From: Sylvia Else on 17 Jun 2010 23:37 On 18/06/2010 10:40 AM, Transfer Principle wrote: > On Jun 17, 6:56 am, Sylvia Else<syl...(a)not.here.invalid> wrote: >> On 15/06/2010 2:13 PM, |-|ercules wrote: >>> the list of computable reals contain every digit of ALL possible >>> infinite sequences (3) >> Obviously not - the diagonal argument shows that it doesn't. > > But Herc doesn't accept the diagonal argument. Just because > Else accepts the diagonal argument, it doesn't mean that > Herc is required to accept it. > > Sure, Cantor's Theorem is a theorem of ZFC. But Herc said > nothing about working in ZFC. To Herc, ZFC is a "religion" > in which he doesn't believe. Well, if he's not working in ZFC, then he cannot make statements about ZFC, and he should state the axioms of his system. > > Else's post, therefore, is typical of the posts which seek > to use ZFC to prove Herc wrong. Part of the problem, as others have noted, lies in determining what it is that Herc thinks he's proving. His assertions become inpenetrable as an increasing function of their distance from the start of his posting. Sylvia.

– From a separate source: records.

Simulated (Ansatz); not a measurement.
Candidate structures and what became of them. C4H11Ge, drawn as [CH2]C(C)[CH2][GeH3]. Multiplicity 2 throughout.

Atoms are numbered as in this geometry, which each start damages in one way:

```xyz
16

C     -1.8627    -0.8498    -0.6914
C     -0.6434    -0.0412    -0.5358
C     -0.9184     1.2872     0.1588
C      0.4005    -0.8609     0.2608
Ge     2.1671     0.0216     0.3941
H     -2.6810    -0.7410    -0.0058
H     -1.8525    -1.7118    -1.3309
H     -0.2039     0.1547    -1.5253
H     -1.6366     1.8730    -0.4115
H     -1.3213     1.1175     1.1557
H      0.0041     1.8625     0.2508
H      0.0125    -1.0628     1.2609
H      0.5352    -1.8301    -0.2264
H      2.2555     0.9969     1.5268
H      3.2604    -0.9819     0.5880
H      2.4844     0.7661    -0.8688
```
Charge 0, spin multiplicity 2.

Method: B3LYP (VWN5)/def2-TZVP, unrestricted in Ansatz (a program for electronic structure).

From: Virgil on 18 Jun 2010 00:47 In article <4c1ae6b7$0$18229$afc38c87(a)news.optusnet.com.au>, "Peter Webb" <webbfamily(a)DIESPAMDIEoptusnet.com.au> wrote: > > > > Since by definition, "listability" = "countability", Cantor's proof of > > unlistability proves uncountability. > > Really? Where did you get that from? > > The computable Reals cannot be listed. > > Therefore according to you they are uncountable. > > But they aren't. > > Maybe your definition needs a little work? Consider the set of computable numbers, S. According to http://en.wikipedia.org/wiki/Countable_set, one definition of such a set, S, being countable is that there is a injective function from S to N, which is equivalent to there being a surjective function from N to S. Since you object to there being any bijection from N to any superset of S, you must equally be rejecting any surjection from N to S and rejecting any injection from S to N, since from any such bijection such a surjection is easily derived. So in what sense do you claim that the the set S of computable numbers is countable? It is certainly not in any sense that I am aware of.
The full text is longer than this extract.